Highly improbable, highly improper situation

Gareth: Lord of Rakes (The Lonely Lords #6) by Grace Burrowes   

...'scandalous, shameful, scounderlous bad man!'
so Felicity Hemmings Worthington at one stage describes Gareth Alexander, Marquess of Heathgate.
I must admit initially I had reservations about the plot. I really liked the main characters but, Yikes! the whole premise left me aghast and agape.
Really I was halfway convinced that Burrowes had run amok and this novel was nothing more than a bodice ripper --albeit 'of the first water.'
My perceptions were turned on their head. Gareth (the novel) emerged as an enthralling, deviously plotted Regency romance embedded in the idea of women and inheritance laws, reverting of land and titles to the crown where no male heir is found, ownership, brothels and prostitutes, and the legalities of this profession in these times. In an  interesting appendage Burrowes discusses these factors.       

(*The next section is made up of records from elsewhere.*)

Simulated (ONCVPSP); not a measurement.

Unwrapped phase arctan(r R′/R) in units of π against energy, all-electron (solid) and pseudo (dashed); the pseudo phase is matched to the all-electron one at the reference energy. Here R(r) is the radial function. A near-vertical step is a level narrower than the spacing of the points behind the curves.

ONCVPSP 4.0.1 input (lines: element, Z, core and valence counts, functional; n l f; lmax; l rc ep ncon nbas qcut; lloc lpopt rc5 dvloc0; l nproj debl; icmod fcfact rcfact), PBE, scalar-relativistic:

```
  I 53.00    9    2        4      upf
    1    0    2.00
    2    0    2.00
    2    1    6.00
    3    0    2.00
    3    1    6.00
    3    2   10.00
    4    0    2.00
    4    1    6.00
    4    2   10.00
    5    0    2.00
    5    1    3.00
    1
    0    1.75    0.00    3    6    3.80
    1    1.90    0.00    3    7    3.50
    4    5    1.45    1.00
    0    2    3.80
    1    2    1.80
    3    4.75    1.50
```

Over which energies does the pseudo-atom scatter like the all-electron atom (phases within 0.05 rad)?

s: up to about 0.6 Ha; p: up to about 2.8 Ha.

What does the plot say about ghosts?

In this Lonely Lords episode a penniless spinster, made penniless by the law of Escheat, (where the title and lands, in this case the title of Viscount belonging to her father, reverts to the crown if no male inheritor can be found), inherits a gaming house/brothel. Conditions of the inheritance are Machiavellian to say the least, including eventual loss of virtue. To save her younger sister from a life of drudgery and pernicury the spinster attempts to fulfill the inheritance.
Added to this the sexual encounters although tender yet passionate are again constructs of the premise. A lot of disbelief initially needs to be suspended.
But then this is perhaps a Beauty and the Beast story in a different guise:
*Dowdy looking Beauty (very proper spinster) in predicament
*Approaches Beast (disenchanted marquess) for distasteful help
*Beast agrees reluctantly
*Beast acts beastly to try to scare Beauty off
*Beast finds himself falling in love
*Beauty finds that beast is all she could wish for
*Beast acts in Beauty's best interests
*Beast rescues Beauty from threats
*Beauty is victim no more
*Alls well that ends well--with surprises--but ah! The agony off getting there!
... and a villain of course lurks in the proverbial shrubbery
There are moments that I really enjoyed in this misplaced unintended relationship.
More than once I was struck by Felicity's introspective musings about their relationship. 'Did a gallant knight ever bring his lady anything more precious than hope?'
Frisson aplenty, steamy romance and more. Good reading!